Hard cell

I had a terrifying dream the other night: A great, unseen power operated an amusement park. Those who followed instructions pranced along, having a merry time and not noticing anything amiss; those who didn't conform were separated from the group and, to their surprise, slowly tortured and killed.

The dream was a neat summary of the column I've been writing about prisons. Probably the best way to understand the scope, barbarity, and sheer sadism of the unseen, ever-expanding American Gulag is as a nightmare.

America's increasingly harsh and punitive attitude toward whomever it brands as criminal, particularly in "the War on Drugs," has led to a stunning growth in incarceration rates. This year, the United States surpassed the 2 million mark in its prison population. That's more than the entire population of West Virginia; it is a quarter of the world's entire prison population. Far too few people wonder what the hell a "free" country is doing imprisoning 1 in 130 of its citizens, some 1 in 28 of its blacks.

Even more disturbingly, corporate America has discovered the profitability of locking people up. Directly and indirectly, a jailed population is good for business. Directly, the nationwide growth of private companies that operate prisons for profit—such prisons have opened recently in Montana and Idaho, and the INS contracts out a for-profit detention center in Seattle—means that inmates additionally suffer through lax supervision and "downsized" education and rehabilitation programs. Indirectly, companies have discovered the benefits of prison labor, in which inmates are paid low low wages (much of which they can't keep), can't unionize, can't complain about conditions, and are promptly delivered to work every day. Moreover, America's prisons are creating an entire class of ex-cons who have that much harder a time afterwards finding jobs that are willing to pay them competitive wages.

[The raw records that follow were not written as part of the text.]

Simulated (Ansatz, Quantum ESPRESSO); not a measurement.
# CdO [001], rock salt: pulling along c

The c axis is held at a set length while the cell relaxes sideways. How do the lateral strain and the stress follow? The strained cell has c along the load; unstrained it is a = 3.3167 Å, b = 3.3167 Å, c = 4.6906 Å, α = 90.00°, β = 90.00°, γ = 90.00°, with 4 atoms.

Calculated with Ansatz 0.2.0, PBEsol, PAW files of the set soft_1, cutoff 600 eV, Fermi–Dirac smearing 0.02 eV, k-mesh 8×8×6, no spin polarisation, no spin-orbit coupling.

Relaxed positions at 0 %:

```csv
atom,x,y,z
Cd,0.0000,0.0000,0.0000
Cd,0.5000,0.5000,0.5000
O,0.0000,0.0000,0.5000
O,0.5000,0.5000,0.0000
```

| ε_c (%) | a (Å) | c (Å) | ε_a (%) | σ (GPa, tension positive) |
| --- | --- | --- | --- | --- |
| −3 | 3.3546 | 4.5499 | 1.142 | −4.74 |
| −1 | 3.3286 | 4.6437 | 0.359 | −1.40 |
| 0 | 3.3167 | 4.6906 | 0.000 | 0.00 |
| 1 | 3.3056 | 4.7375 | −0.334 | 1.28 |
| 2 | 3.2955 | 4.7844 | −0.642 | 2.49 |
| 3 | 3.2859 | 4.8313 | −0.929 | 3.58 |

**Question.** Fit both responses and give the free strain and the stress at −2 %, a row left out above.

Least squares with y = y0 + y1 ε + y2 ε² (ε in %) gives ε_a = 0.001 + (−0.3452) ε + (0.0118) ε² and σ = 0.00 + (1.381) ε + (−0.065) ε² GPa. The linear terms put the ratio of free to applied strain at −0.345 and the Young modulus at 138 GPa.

"There's this whole sense from Congress on down that prisoners are somehow less than human and that you can do anything you like behind prison walls," says Jenni Gainsborough of the DC-based Sentencing Project. The group tracks the excesses of the nation's prisons: sensory deprivation, stun technology, abuse of solitary confinement, etc. Gainsborough says that Washington state's prisons are better than most nationally but that the trend, like everywhere else, is steadily and rapidly worsening. Particularly noteworthy, in Washington and elsewhere, is the new trend toward "super-max" prisons—prisons or control units whose harshness has justifiably drawn accusations of torture and inhumane treatment from groups such as Amnesty International and Human Rights Watch. A half-dozen such units are now being built in Washington state.

The outrages seem endless. Prisons are chronically overcrowded; inmates are shuttled from state to state, as prisons— especially private ones—juggle to keep their beds full. Mandatory sentencing keeps inmates in longer; punitive parole boards prevent release even when inmates have served their time well. How does any of this serve society?

During a season in which we heard repeated platitudes about exercising one's right to vote, we heard nothing about the 4 million current and former prisoners who cannot vote. Disproportionately, the ban on voting—like criminal justice matters in general—falls hardest on minorities, especially African Americans. The number of young African-American men who have been swept up by the law and subsequently lost the right to vote is so extensive it has led some in the African-American community to worry aloud about an intentional campaign to disenfranchise blacks.

These measures serve no defined purpose other than to exact societal revenge for what are often, as in the War on Drugs, "crimes" that hurt no one but the criminal. From any kind of penological standpoint, the measures are counterproductive; sooner or later, most prisoners are going to reenter society, and it simply makes more sense for them to be suitably chastened but to have a job skill and a way to "go straight." Instead, we are warehousing literally millions of people who rot away, spending 23 or more hours a day in a cage, day after day after day. Unless they are unusually resourceful, they are learning nothing but anger and the tools of various criminal trades from fellow prisoners.

It is a state of affairs the country should be deeply ashamed of; instead, both major presidential candidates touted their love of the death penalty and the War on Drugs, and Washington state had a gubernatorial candidate, John Carlson, who was propelled to political relevance by his tough-on-crime initiatives. Cons and ex-cons, remember, can't vote. All signs are that locking up as many people as possible, for as long as possible, as harshly as possible, is deeply popular with most Americans. But then, the spectacle of Christians vs. lions at the Roman Colosseum drew sellout crowds.

Good evening, ma'am . . .

On the other hand, not everybody wants to vote. . . . After about the dozenth of those annoying "Don't forget to vote Nov. 7" phone calls, it occurred to me that anarchists should organize a "get out and don't vote" phone bank before elections. Some folks would surely think it was a prank, but I'll bet it would lead to a lot of interesting and revealing conversations. How about it?